Numerous organizations have pocketed more than $1.4 million in taxpayer incentives to hold events at the Monona Terrace Community and Convention Center in Madison, Wis., a lure that several have said is entirely unnecessary.
The reason? Some of those agencies would have used the Madison facility anyway.
Yet the city has already committed at least an additional $313,000 in incentives through 2020, a figure that’s expected to increase if more gatherings are scheduled.

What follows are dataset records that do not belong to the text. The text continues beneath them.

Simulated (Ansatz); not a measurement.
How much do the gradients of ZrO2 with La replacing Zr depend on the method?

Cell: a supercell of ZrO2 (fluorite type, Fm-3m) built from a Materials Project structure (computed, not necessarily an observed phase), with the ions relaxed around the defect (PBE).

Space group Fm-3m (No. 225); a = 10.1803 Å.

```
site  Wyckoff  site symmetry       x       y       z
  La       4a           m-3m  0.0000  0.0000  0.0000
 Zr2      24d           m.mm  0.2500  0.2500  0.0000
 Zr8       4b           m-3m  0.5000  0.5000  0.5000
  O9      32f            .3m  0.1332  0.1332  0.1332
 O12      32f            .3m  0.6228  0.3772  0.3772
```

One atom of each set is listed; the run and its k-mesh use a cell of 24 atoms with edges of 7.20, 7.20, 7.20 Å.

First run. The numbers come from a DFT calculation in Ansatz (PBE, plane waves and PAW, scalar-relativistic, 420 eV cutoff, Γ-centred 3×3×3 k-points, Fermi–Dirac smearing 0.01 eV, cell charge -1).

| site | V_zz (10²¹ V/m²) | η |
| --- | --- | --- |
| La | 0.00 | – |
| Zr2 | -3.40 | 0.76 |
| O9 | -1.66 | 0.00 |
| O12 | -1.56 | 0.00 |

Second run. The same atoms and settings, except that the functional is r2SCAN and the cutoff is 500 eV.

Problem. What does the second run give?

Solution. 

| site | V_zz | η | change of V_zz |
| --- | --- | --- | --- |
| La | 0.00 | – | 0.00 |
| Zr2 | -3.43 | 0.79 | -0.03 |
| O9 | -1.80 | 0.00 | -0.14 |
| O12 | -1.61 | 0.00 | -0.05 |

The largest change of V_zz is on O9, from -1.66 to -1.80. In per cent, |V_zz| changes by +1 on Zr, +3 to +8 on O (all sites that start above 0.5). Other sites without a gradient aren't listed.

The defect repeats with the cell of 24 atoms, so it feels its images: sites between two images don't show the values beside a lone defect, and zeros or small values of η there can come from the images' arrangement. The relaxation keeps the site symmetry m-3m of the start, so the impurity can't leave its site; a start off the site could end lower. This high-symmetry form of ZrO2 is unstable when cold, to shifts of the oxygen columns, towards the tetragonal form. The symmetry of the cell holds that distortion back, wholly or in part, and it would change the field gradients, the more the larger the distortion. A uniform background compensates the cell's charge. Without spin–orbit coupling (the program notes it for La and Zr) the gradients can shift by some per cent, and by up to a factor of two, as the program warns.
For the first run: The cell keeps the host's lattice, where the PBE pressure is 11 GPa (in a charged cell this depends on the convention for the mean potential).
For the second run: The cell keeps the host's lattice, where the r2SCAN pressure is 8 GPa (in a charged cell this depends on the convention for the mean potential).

That $1.75 million is a drop in the bucket compared to several alternatives being considered to entice more and bigger groups to come to the highly subsidized $67.4 million convention center, with one requiring as much as $88 million in taxpayer support.
Proposal for New Hotel
City officials are reviewing various proposals to redevelop the nearby Judge Doyle Square, including building a 300-room destination hotel with significant meeting space, commercial development, housing and parking.
In the meantime, Madison will continue to dole out up to $200,000 a year in hotel room tax revenues from the Monona Terrace booking event assistance account to encourage groups to use the local complex.
More and more publicly financed convention centers across the country are using similar tax-fueled incentive programs to stay competitive in an industry that, in spite of a rise in new facilities, has remained relatively flat for more than a decade.
Bill Zeinemann, associate director of marketing and event services for the Monona Terrace, calls the booking event assistance fund an excellent investment that allows the city to attract visitors that might not otherwise come to the facility.
Monona Terrace bases its incentives on a formula estimating what groups might bring to the city in terms of out-of-town attendance and direct spending by visitors.
“It’s something we need to have to effectively compete,” Zeinemann said.
Little Influence on Decisions
But most representatives of organizations that have or plan to use Monona Terrace and returned phones calls to Wisconsin Reporter say the incentives don’t make or break their decision in coming.
“Sometimes we don’t even know about those programs until afterwards,” said Louise Murgia, interim executive vice president of the Society of American Foresters, which is slated to receive $39,000 for its national convention in 2016.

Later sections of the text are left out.